Though the book is dated (pre-wrath has replaced mid-tribulationism), it remains valuable for a number of reasons. Reiter’s essay on the development of American premillennialism is worth the price of the book. Many have a tendency to lump all premils as rednecks who are looking for the Red Heifer. But what Reiter shows is that early premillennials were aware of difficulties in the system, and they tried to fix them.
Feinberg gives the standard pre-tribulational argument. Key argument: God has not only exempted the church from God’s wrath, but from the season of God’s wrath (Feinberg 58, 63). Feinberg’s key argument is that Revelation 3:10 means that God will keep the church out of the tribulation.

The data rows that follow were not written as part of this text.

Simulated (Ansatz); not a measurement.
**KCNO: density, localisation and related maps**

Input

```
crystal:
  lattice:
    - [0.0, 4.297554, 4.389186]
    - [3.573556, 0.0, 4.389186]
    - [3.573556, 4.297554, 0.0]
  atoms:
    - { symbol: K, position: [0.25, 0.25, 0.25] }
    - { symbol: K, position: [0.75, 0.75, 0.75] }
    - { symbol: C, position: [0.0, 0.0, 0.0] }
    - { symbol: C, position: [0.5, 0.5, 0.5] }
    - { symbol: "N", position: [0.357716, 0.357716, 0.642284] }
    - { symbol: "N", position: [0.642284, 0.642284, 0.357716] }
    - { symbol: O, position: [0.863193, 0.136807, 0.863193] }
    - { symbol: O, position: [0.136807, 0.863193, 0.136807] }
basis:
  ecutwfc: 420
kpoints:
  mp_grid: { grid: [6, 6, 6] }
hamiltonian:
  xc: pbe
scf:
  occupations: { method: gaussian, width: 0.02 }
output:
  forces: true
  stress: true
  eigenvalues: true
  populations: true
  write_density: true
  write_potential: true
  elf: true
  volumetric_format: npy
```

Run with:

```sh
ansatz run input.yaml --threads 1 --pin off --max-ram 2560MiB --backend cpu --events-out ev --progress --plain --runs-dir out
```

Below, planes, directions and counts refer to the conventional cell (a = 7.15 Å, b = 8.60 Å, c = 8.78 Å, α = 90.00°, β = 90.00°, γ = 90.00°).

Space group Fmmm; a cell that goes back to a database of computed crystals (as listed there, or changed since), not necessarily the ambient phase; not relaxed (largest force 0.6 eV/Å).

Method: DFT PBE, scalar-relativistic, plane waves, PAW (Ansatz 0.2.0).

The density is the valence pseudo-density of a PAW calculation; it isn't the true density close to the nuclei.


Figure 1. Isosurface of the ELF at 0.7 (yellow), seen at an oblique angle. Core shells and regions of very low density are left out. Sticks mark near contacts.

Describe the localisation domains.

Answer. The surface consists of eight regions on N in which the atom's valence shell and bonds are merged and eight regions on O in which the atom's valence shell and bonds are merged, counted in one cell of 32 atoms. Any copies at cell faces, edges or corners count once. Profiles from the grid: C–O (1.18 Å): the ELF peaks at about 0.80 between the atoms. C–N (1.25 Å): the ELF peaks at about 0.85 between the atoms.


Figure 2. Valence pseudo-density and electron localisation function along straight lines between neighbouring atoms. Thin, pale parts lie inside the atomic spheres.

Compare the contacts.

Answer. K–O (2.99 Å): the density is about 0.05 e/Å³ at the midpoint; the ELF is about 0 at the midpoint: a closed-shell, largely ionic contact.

He further claims there must be an interval of time between the Rapture and the 2 Coming (72). The Millennium has nonglorified bodies. And since all wicked will be immediately judged in the Second Coming (Matt. 25:31-46), then there must be a category of saved yet nonglorified bodies?
Response: Douglas Moo
The most fatal argument is that the martyred saints in Revelation 6 are asking God when his wrath will begin? This implies it hasn’t happened yet. Therefore, the time of Tribulation is not totally a time of wrath.
Response: Gleason Archer
Feinberg admits that the Day of the Lord referred to in 2 Thess. 2:3-4 does not start until the middle of the week (Feinberg 61). This is very close to pre-wrath.
Douglas Moo gives the post-trib argument, and since it is relatively familiar to American evangelicals, I will focus on Gleason Archer’s mid-tribulational view. It never gained much ground and has since been replaced by pre-wrath.
The Case for the Mid-Seventieth Week Rapture
The rapture will precede the second advent of Christ. So far that sounds like pre-trib, but there are a few differences. Archer places the rapture in the middle of Daniel’s 70th week.
Rider on the White Horse in Revelation 19. This is the big weakness of post-tribulationism. Where do these saints come from (Archer 120). These saints appear to have already been “clothed” (2 Cor. 5:2; 1 John 3:2).
Two phases of the Parousia (cf. response to Moo, 213ff). There is no hint of apocalyptic struggle in the primary rapture passage (1 Thess. 4:13-18). In verse 14 it says “God will bring with him those who have fallen asleep through (dia) Christ Jesus.” Those who have died in Christ will not be raised until the rapture (214). They will not accompany the Lord in his descent without their resurrected bodies.
So who won? Not really anyone. Feinberg made a few good points, but his church/israel dichotomy hamstrung his whole project. Moo’s responses were fairly good but post-trib is just so complex that I can’t follow him. Archer’s placing the rapture midway through the 70th week is interesting, if a bit arbitrary. I think Alan Kurschner’s recent teaching on pre-wrath holds more promise.